GNI

As part of the MONIT infrastructure we have implemented the concept of "GNI" (Generic Notification Infrastructure) and we offer several ways to interact with it.

Once an alert has been submitted to the GNI infrastructure it will arrive to Opensearch and depending on the data, will as well arrive to one of the supported targets.

Document schema

When integrating with GNI, the shaped document will have a set of fields available, based on the integration mechanism the name of the labels to submit might vary, check the supported integrations documentation to get a better understanding on those.

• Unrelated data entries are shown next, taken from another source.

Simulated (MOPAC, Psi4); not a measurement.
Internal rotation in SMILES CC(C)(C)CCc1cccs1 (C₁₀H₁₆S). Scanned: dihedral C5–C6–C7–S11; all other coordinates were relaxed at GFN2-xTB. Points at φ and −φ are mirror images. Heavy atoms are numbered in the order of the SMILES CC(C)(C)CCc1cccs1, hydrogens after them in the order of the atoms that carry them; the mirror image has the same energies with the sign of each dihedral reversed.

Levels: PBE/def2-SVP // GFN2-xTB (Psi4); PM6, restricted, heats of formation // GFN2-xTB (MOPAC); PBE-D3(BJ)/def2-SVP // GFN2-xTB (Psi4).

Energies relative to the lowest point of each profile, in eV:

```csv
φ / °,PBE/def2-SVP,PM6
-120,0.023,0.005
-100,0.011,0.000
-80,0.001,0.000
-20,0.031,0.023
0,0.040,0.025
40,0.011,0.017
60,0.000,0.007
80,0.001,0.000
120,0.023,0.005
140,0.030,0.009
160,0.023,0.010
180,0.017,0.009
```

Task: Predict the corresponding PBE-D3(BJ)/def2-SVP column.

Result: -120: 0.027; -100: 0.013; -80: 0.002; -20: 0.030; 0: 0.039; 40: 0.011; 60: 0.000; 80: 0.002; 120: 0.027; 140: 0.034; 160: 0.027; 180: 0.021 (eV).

alarm_name: The name of the alarm
alarm_type: The alarm type, possible values:
- app: Default type, used for any alert that's specific to application layer
- hw: Used for alerts related to hardware components (disks, memory modules...)
- os: Used for alerts related to OS (cpu/memory utilisation...)
collectd_namespace: If Collectd generated information about the namespace
correlation: The condition that was met to generate the alarm
description: A more verbose (than summary) description of the alarm
entities: The entity being alarmed, such as hosts, services, etc
metrics: The name of the metrics that triggered the alert
roger_alarmed: The masking of the alert in the Roger service
source: The name of your dataset/producer
status: The alarm state, possible values: OK, WARNING, FAILURE
status_flag: A numeric value for the state: OK -> 1, WARNING -> 0.5, FAILURE -> 0
summary: A short summary of the alarm, if not available the alertname will be used instead
targets: An array with information about where to send the alarm, possible values: snow, email and sms e.g: ["snow"]
troubleshooting: A link providing troubleshooting details

On top of these, there are also target specific fields, these appear in a nested field (i.e: "{snow: {}, email: {}, sms: {}}"):

snow:
- service_element: the SNOW SE of the incident
- functional_element: the SNOW FE of the incident
- assignment_level: the SNOW assignment level of the incident (as an int)
- grouping: (deprecated, use hostgroup_grouping) if the incident should be grouped by hostgroup
- hostgroup_grouping: if the incident should be grouped by hostgroup
- auto_closing: if grouping is disabled, OK alerts automatically close tickets
- notification_type: the alarm type, possible values: app (default), hw, os
- watchlist: String representing a comma separated list of emails that will form the watchlist of the SNOW incident e.g: "email1,email2,..."
email:
- to: the recipient(s) of the email
- cc: the address(es) to include as CC
- bcc: the address(es) to include as BCC
- reply_to: the email to reply to
- send_ok: if enabled, emails will be sent upon receiving OK alarms; defaults to false
sms:
- to: the recipient of the text message in international format (restrained to CERN numbers, i.e. +4175411xxxx)
- send_ok: if enabled, text messages will be sent upon receiving OK alarms; defaults to false

Supported targets

SNOW

It is possible to create ServiceNow incidents from alerts integrated in the MONIT infrastructure.

Ticket formatting

Short Description: summary

Description: Most of the lines will only appear if the linked label is available

  Alarm: *alarm_name*
  Metrics: *metrics*
  Status: *status*
  Entities: *entities**
  Producer: *source*
  Grouping: *Hostgroup if hostgroup_grouping, else Entities*
  Hostgroup: *submitter_hostgroup*
  Collectd namespace: *collectd_namespace*
  *description*

Grouping

All alerts are grouped by default and the infrastructure allows to specify if alerts are grouped by "entity" or "hostgroup". To control this selection please use the snow_hostgroup_grouping parameter.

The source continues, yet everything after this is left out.